Classic or trendy? Ready, set, go

 

Classic, nice. I don't dig the super wide peak lapels, but I am a narrow guy.

 

J

post #24317 of 33197
Quote:
Originally Posted by J011yroger View Post
 

 

Classic, nice. I don't dig the super wide peak lapels, but I am a narrow guy.

 

J

 

They aren't super wide, just wider than usual.  I am pretty sure they are 4", which is only half an inch wider than standard.  They could be 4.5" but I don't think so.  My morning coat has wider lapels; I was really surprised how well they worked on my frame.  I wouldn't order them that size unless it was my third or fourth dinner jacket, though.

post #24318 of 33197
Quote:
Originally Posted by ImTheGroom View Post

They aren't super wide, just wider than usual.  I am pretty sure they are 4", which is only half an inch wider than standard.  They could be 4.5" but I don't think so.  My morning coat has wider lapels; I was really surprised how well they worked on my frame.  I wouldn't order them that size unless it was my third or fourth dinner jacket, though.

I am a 40l, 32" waist and have 3 dinner jackets, just haven't found a double breasted or wide lapel one that looks good on me, I feel like it monopolizes the entire torso.

I'm looking for a midnight peak lapel DJ, but am kind of torn as to lapel width.
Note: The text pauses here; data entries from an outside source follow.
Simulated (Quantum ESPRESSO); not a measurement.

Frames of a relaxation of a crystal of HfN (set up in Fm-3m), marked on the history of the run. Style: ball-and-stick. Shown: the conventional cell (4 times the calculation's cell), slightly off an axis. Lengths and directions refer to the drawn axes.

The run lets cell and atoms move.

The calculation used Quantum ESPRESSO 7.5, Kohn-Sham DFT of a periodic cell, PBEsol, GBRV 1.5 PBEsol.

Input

I think the 4" is great if you are a big dude and wear a 46"+ jacket.

J
post #24319 of 33197
Quote:
Originally Posted by J011yroger View Post

What would you wear to see a play when black-tie would be major overkill? Double duty for dinner on the town later. 

Am I right that a charcoal/grey/navy pinstripe suit would look like I just came from work?

J
Too many variables to make any kind of guess -- but personally, I avoid pinstripes unless it's daytime and non-interview business is being discussed.
post #24320 of 33197
Quote:
Originally Posted by Dingusberry View Post

And could you please suggest a couple brands that make jackets without working cuffs?
I recall you asking much the same question a few weeks ago, to which I replied that the vast majority of brands do not include working cuffs on their jackets. But perhaps I should have elaborated somewhat.

The overwhelming majority of suit jackets and sport coats do not feature working cuffs. Indeed, one could quite possibly go to a typical menswear store, or the suit department of a good department store, and find that jackets and suit jackets with working cuffs are outnumbered literally 100-1 by their non-working cuff counterparts.

One reason for this is fairly simple - In buying an off-the-rack (OTR, sometimes known as ready to wear, or RTW) suit or jacket, having the sleeve length altered is an extremely common thing. And it is much easier and less expensive to get the sleeves shortened somewhat when there are not working cuffs at the end of the sleeve.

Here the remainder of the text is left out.